Anywhoo, the gasoline shortage I mentioned last week has ended without too much drama. No need for the French army to deliver supplies, as some editorialists were suggesting last week, 96% of gas stations across the country are back to normal. Just in time for the big push to the Christmas!

Other than that there is not too much exciting happening in France at the moment. In fairness, school was off for the past 2 weeks, so who can really manage to follow the news with children yelling in the background?

We’re also all just watching in bafflement at the chaos at Twitter headquarters, which I can state clearly, could never happen in France. You simply cannot acquire a company and fire people in France overnight like this, for a company the size of Twitter.

For one, financial historians will remember how in 2013 the French govt stepped in and stopped Daily Motion from being acquired by Yahoo. Secondly for the layoffs, it would be called a “Plan Social” and any layoff plan would have to be negotiated and approved by the Union Comité d’Entreprise and the Inspector de Travail.

In all, it can easily take a year or two, by the time an acquisition and French Plan social is drafted, approved, and acted on, along with a large negotiated payout and likely another 2 years unemployment coverage with it from the state.

So you can imagine the number of articles in French newspapers trying to explain how the Twitter situation isn’t all that unusual in the Anglosphere.

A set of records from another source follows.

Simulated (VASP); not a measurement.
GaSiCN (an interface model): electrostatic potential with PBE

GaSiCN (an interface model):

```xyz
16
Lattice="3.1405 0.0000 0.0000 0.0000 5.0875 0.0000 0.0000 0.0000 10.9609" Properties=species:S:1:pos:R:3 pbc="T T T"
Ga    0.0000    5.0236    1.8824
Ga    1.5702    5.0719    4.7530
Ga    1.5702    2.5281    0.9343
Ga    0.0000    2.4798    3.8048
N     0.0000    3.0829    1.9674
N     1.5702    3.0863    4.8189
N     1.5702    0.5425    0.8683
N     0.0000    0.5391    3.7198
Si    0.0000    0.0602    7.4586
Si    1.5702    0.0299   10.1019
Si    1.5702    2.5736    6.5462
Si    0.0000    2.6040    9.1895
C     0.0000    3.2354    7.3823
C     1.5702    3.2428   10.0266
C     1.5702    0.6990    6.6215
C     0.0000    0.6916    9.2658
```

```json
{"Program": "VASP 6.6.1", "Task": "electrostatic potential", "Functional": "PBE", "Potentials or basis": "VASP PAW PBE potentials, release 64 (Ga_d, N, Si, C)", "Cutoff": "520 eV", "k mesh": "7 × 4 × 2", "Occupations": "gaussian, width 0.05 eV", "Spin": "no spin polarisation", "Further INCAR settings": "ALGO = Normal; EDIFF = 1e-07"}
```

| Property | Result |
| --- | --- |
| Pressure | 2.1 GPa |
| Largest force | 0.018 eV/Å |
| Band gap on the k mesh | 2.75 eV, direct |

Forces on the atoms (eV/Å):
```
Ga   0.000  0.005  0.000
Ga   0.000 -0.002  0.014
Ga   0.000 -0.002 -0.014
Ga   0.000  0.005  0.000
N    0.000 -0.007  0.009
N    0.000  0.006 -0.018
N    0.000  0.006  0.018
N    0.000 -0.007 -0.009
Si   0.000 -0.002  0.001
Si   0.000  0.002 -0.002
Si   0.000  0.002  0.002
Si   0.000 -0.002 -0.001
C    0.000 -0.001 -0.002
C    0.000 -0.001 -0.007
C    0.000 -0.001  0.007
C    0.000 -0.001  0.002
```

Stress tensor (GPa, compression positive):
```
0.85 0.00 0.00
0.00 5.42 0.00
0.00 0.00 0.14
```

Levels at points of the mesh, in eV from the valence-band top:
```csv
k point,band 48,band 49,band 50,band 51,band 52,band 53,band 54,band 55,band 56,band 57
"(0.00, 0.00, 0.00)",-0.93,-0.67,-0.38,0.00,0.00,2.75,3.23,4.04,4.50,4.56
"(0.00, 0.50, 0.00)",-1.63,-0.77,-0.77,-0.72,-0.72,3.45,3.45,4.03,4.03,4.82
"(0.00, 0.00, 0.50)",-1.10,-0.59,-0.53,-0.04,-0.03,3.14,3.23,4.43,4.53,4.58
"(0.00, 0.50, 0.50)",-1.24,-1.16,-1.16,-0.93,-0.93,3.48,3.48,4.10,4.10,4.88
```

One must pick I suppose, good winter weather in the U.S. or social safety net protections in France?

Until then, the French govt spokesperson Olivier Véran (and potential 2027 Presidential candidate) has announced that he is not going to be paying for the blue checkmark.

And when it comes to social networks, I hear that Mastadon is trending (a German company ndlr) so let’s see how that goes. But we’ll always have email!